Updated September 28, 2012, 10:59 a.m. ET

BofA to Pay $2.43 Billion in Merrill Settlement

By CHRISTIAN BERTHELSEN

Bank of America Corp. BAC -1.06%agreed to pay $2.43 billion to settle claims it misled investors in its 2009 acquisition of Merrill Lynch & Co., in the largest settlement of a financial crisis-related shareholder class-action suit.

The agreement represents the latest effort by Brian Moynihan, chief executive of the nation's second-largest bank by assets, to deal with the consequences of a pair of acquisitions the bank hastily made during the financial crisis: the 2008 acquisition of mortgage lender Countrywide Financial Corp. for $2.5 billion and the $19 billion Merrill Lynch purchase.
Bloomberg News

The pact shows that four years after the financial crisis, Bank of America continues to pay a hefty price for those deals, engineered by former Chief Executive Kenneth D. Lewis, who left the bank in 2009. Bank of America last year agreed to pay $8.5 billion to settle claims brought by investors who took a beating on mortgage bonds issued by Countrywide before the housing market collapsed.

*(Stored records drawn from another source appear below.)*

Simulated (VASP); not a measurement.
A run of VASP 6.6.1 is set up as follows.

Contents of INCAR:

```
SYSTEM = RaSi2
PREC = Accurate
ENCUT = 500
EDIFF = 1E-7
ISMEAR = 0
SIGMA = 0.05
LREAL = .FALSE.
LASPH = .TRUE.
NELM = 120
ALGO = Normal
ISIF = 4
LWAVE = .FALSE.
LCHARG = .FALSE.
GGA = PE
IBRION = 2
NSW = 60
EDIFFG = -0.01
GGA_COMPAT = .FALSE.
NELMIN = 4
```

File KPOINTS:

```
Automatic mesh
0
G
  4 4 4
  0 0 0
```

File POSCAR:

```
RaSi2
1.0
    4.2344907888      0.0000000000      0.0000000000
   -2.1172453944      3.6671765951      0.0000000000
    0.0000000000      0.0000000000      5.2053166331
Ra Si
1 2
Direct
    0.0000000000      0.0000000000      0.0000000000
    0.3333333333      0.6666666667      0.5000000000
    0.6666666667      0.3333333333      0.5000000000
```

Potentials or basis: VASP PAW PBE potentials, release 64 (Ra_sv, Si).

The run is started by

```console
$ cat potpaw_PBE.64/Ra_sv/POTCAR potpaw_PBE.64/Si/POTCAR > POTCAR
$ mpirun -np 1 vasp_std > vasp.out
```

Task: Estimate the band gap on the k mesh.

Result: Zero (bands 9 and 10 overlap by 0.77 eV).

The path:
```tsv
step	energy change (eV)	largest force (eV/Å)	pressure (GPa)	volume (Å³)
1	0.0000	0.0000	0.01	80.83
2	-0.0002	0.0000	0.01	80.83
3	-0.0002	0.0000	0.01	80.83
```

Plaintiffs claimed Bank of America and certain of its officers made false or misleading statements about the financial health of Bank of America and Merrill Lynch. Bank of America said it denies the allegations and is settling "to eliminate the uncertainties, burden and expense of further protracted litigation."
"Resolving this litigation removes uncertainty and risk and is in the best interests of our shareholders," said Mr. Moynihan. "As we work to put these long-standing issues behind us, our primary focus is on the future and serving our customers and clients."
Share of Bank of America fell in morning trading on the New York Stock Exchange to $8.88. The company's shares traded as high as $39 in the month before it announced the Merrill acquisition in September 2008.
The Charlotte, N.C., company said it would make certain corporate governance changes as well, principally tied to compensation and board review of acquisitions.
The company, which has set aside tens of billions of dollars to pay legal costs tied to acquisitions and souring mortgages since the crisis, said it would take an additional litigation cost of $1.6 billion in the third quarter.
In announcing the deal, Bank of America also said accounting charges stemming from the settlement and other litigation, combined with charges for U.K. tax liability and adjustments to the valuation of its debt, would amount to 28 cents per share in the third quarter. The consensus estimate of analysts was for a profit of 13 cents per share.
After the news, JMP Securities JMP -0.36%analyst David Trone adjusted his third quarter estimate to a loss of 17 cents per share.
In addition to the litigation expense, Bank of America said it expects its third-quarter results to be negatively impacted by $1.9 billion before taxes in negative fair value option adjustments and debit valuation adjustments related to an improvement in the company's credit spreads, and a previously reported charge of about $800 million to income tax expense for changes in the U.K. corporate tax rate and the related effect on the deferred tax asset valuation.
Litigation expense, improvements in the company's credit spreads and the U.K. tax charge are expected to hurt reported third-quarter per-share earnings by about 28 cents.
Under terms of the proposed settlement, Bank of America will institute or continue certain corporate governance policies until Jan. 1, 2015, including those relating to majority voting in director elections, annual disclosure of noncompliance with stock ownership guidelines, policies for a board committee regarding future acquisitions, the independence of the board's compensation committee and its compensation consultants, and conducting an annual "say-on-pay" vote by shareholders.